An anonymous compliment helped steer Chelsea Murdock toward her career.
In 2009, Murdock was a freshman geology major who enjoyed writing Harry Potter fan fiction in her spare time. One of her online posts elicited a glowing response from a reader.
“The message said that if I wasn’t pursuing writing, I was wasting my life,” Murdock recalled.
She took the message to heart, changed her major to English, and later earned a Ph.D. in rhetoric and composition.
Now, Murdock is helping students realize their own writing potential – though in a more academic style.
Recently named director of the Writing Center, Murdock came to Clemson over the summer after serving a year as assistant director of a similar center at the Georgia Institute of Technology.
Murdock wants to put the Writing Center at the heart of our campus, boosting University-wide awareness of this vital resource.
The mission of the Writing Center is to assist anyone from first-year students to Ph.D. candidates – and faculty, too.

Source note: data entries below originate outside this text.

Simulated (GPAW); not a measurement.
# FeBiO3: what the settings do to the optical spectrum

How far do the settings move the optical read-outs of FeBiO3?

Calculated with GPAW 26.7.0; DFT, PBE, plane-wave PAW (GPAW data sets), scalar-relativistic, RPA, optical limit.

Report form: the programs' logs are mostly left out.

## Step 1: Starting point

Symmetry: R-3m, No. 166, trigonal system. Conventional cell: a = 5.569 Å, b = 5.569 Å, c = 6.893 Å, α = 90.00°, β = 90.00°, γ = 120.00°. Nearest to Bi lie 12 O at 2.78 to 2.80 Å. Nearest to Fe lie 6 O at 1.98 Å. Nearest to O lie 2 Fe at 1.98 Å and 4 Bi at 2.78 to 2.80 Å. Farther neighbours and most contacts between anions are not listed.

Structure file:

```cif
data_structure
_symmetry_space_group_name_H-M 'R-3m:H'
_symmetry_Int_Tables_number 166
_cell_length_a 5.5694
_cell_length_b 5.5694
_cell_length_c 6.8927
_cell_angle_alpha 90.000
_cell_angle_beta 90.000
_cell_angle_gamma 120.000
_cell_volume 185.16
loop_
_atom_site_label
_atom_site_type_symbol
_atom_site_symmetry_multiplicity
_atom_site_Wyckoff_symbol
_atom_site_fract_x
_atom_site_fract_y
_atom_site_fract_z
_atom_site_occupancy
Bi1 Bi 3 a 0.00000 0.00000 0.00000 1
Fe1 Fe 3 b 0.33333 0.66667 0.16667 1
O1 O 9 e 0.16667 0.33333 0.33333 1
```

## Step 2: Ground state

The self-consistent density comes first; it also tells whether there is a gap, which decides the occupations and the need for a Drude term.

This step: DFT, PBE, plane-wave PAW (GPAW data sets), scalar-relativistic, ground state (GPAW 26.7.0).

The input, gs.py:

The center offers one-on-one attention that’s particularly effective at helping improve writing skills. All services offered to students are free of charge.
“We support writers at any stage of the process for any genre of communication in any discipline,” Murdock said. “We serve the whole campus community.”
“I definitely want to get the word out,” she said.
Murdock began her own college career at Columbus State University in Georgia as a voice major (mezzo-soprano) before switching to geology.
Writing was always an interest – she had written sci-fi fan fiction since she was 15. Yet when she received that online compliment, it changed everything.
“It was a turning point,” she said. “I had been told by my friends and family for years that I should have been pursing English studies, and I kept saying no, but I got that review and it was a lightbulb moment. That brought me around to English and I never left.”
Murdock graduated magna cum laude from Kennesaw State University with a bachelor’s degree in English. As an undergraduate, she began tutoring students in writing.
In 2017, she earned her Ph.D. in rhetoric and composition from the University of Kansas through a five-year program that bypassed a master’s degree. Murdock then taught classes in English composition while serving as assistant director of the Communication Center at the Georgia Institute of Technology.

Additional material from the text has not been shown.